'We're done. This is the end of the 2020 election': Maricopa County officials rebut error-plagued review
Maricopa County officials on Wednesday undercut nearly every claim that cast doubt on the validity of ballots in an error-plagued report that Arizona Senate Republicans had commissioned of the 2020 election.
The officials issued a 93-page rebuttal to the claims made by Cyber Ninjas, the company that state Senate Republicans had hired to conduct the election review, and its subcontractors.
"The truth is the Maricopa County 2020 election was not stolen from Donald Trump," said County Recorder Stephen Richer, a Republican elected in 2020 who has defended the integrity of an elections office that was overseen by the Democrat he defeated.
Presenting the rebuttal to the Maricopa County Board of Supervisors in a four-hour meeting Wednesday, county elections officials said that 76 of the 77 claims made in the Cyber Ninjas report were false or misleading.
They confirmed one error that Cyber Ninjas had identified: Fifty ballots had been double-counted. They were scanned and tabulated twice by a temporary employee who was among many hired to help with the election, said Scott Jarrett, the county's co-director of elections. He said the double-counted ballots did not change the outcome of any election.
County officials said they had identified 37 additional ballots that could merit further investigation and had forwarded those to the Arizona attorney general.
"We actually went and researched every single voter. And if, in the very rare instance, there was anything that was potentially unlawful, it was referred to the attorney general," Richer said.
Arizona Senate President Karen Fann, who commissioned the Cyber Ninjas' review, had not yet watched the Maricopa County officials' presentation and did not have a comment, communications director Kim Quintero said.
Representatives for Doug Logan, the head of Cyber Ninjas, did not respond to CNN's request for comment.
Bill Gates, the chairman of the Maricopa County Board of Supervisors, said he hopes Arizona lawmakers ignore the Cyber Ninjas report as they consider overhauling elections laws.
"It's been debunked and it was written by people who are not experts in the field," Gates said. "We're done. This is the end of the 2020 election. We have addressed the issues; we have debunked them."
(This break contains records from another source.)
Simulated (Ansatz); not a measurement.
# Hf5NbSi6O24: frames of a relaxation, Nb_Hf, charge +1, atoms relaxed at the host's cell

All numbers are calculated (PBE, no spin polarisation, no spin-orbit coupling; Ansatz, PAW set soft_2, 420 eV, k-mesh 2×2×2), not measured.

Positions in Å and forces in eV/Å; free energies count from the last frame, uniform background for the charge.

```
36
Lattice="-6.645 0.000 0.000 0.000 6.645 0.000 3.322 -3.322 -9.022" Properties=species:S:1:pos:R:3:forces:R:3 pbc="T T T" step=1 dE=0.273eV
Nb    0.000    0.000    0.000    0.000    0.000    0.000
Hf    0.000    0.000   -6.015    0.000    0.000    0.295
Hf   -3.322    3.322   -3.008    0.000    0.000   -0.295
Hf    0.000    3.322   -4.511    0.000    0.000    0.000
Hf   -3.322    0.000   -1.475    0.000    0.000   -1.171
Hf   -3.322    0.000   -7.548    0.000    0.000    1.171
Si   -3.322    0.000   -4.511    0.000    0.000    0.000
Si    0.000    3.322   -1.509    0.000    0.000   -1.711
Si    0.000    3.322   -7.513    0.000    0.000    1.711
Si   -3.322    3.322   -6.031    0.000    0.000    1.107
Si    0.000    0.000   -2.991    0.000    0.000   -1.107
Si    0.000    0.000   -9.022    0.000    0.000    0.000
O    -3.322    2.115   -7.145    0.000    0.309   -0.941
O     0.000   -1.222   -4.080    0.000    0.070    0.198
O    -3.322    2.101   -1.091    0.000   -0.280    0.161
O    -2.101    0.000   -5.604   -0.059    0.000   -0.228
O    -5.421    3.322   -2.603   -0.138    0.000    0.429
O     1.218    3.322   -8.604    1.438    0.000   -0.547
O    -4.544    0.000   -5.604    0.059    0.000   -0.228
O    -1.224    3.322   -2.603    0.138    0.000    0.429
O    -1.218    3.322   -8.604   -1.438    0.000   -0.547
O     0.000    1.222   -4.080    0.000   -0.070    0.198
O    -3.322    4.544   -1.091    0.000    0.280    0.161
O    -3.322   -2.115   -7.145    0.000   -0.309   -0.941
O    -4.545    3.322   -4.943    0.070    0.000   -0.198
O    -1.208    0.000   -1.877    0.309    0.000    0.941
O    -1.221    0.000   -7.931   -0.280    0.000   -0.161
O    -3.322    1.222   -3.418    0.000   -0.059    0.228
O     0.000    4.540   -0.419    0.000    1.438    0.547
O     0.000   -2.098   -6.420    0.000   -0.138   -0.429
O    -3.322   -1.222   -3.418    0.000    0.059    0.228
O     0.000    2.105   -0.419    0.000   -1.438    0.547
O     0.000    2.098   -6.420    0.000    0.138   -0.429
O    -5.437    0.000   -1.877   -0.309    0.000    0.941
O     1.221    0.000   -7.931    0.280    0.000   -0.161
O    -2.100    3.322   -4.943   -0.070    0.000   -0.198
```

The Cyber Ninjas' report, presented in September 2021, showed that its hand count of ballots virtually matched what the county had reported. However, the report also cast doubt on more than 53,000 ballots out of the 2.1 million cast in Maricopa County, the largest county in a state where President Joe Biden defeated Trump by 10,457 votes.
The Cyber Ninjas report was based on a review that used tactics that elections experts in both parties had said for months were certain to produce inaccurate results. And many of its conclusions were disproven by county officials, journalists and elections experts in real time.
Still, Trump and his allies seized on those elements of the report, citing them to support the former President's lies that voter fraud was responsible for his 2020 loss.
The largest batch of ballots that Cyber Ninjas and its subcontractors had called into question were 23,344 mail-in ballots that they claimed had come from people who had moved. They had drawn that conclusion after analyzing names and years of birth, with the help of a third-party commercial database.
County officials said those methods were faulty, in part because they ignored the reality that some people with the same name will be born in the same year in the most populous county in Arizona.
Reviewing Cyber Ninjas' data, county officials used more data, including full names, dates of birth, Social Security numbers, state-issued IDs, presidential election voting histories, signatures and, in some cases, parents' last names and voters' occupations.
"The County reviewed voters from these seven data sets and found that the methodologies and claims were inaccurate," the rebuttal said. "The analysis that Cyber Ninjas performed relied on the use of a third-party commercial database. The combination of the use of this commercial database and the soft matching techniques are likely a key reason Cyber Ninjas made incorrect conclusions."
The report also delves into scathing detail on the tactics used by Shiva Ayyadurai, an elections conspiracy theorist who Cyber Ninjas had tapped to review mail-in ballot envelopes. His false claims, based on a lack of understanding of Arizona's early-voting laws and how ballot envelopes had been scanned, had already been widely debunked, but they have been cited by Trump and his allies in order to cast doubt on tens of thousands more ballots.